For the moment, expansion plans for the Brazilian market are mainly focused on Alaska pollock and salmon. Depending on market demand, ASMI could opt to give other species such as black cod and halibut a greater marketing push.

Brazil already has a developed appetite for salted, dried cod particularly around the Christmas and Easter period.

One of the aims is to expand partnerships with Portuguese salted cod processors such as Bom Porto and Riberalves, which buy Alaskan cod as a raw material before shipping it to Brazil in processed form.

Alaska views Brazil's large Japanese descendent community as a strong sales opportunity both in retail and foodservice terms.

More than 1.5 million Japanese descendents live among the São Paulo population of 17 million inhabitants, the largest Japanese Diaspora outside of Japan.

Alaskan products have already established a presence in some of the larger nationwide supermarkets in Brazil such as Pão de Açucar, Carrefour, Walmart and other smaller, regional chains including G Barbosa, Zona Sul and Zaffari.
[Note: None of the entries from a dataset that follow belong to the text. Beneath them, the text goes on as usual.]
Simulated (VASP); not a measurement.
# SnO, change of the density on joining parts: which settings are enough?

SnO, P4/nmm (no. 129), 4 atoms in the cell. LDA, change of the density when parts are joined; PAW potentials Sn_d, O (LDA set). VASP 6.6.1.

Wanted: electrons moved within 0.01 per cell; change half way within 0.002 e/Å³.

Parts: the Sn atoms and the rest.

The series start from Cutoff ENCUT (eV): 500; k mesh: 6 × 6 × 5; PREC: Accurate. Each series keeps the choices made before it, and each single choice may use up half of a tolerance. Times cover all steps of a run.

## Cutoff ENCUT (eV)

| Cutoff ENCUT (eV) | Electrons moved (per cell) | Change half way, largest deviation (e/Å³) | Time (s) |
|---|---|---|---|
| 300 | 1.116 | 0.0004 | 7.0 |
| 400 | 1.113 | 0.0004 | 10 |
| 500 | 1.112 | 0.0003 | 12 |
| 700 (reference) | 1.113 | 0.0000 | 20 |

Other small and medium-sized retailers are in Alaskan marketing executives' sights along with partnerships with foodservice chains and individual outlets.

"There are already a lot of Japanese restaurants in São Paulo and Rio de Janeiro using the products and of course we would like there to be more," Nascimento said.

Northeastern states such as Bahia where fish consumption is well established, particularly in coastal areas, may also be a target for the Alaskan industry.

***[EDITORS NOTE: ASMI subsequently said the figure for Alaska pollock and wild salmon exports to Brazil was 3,000 metric tons "as figures can vary".]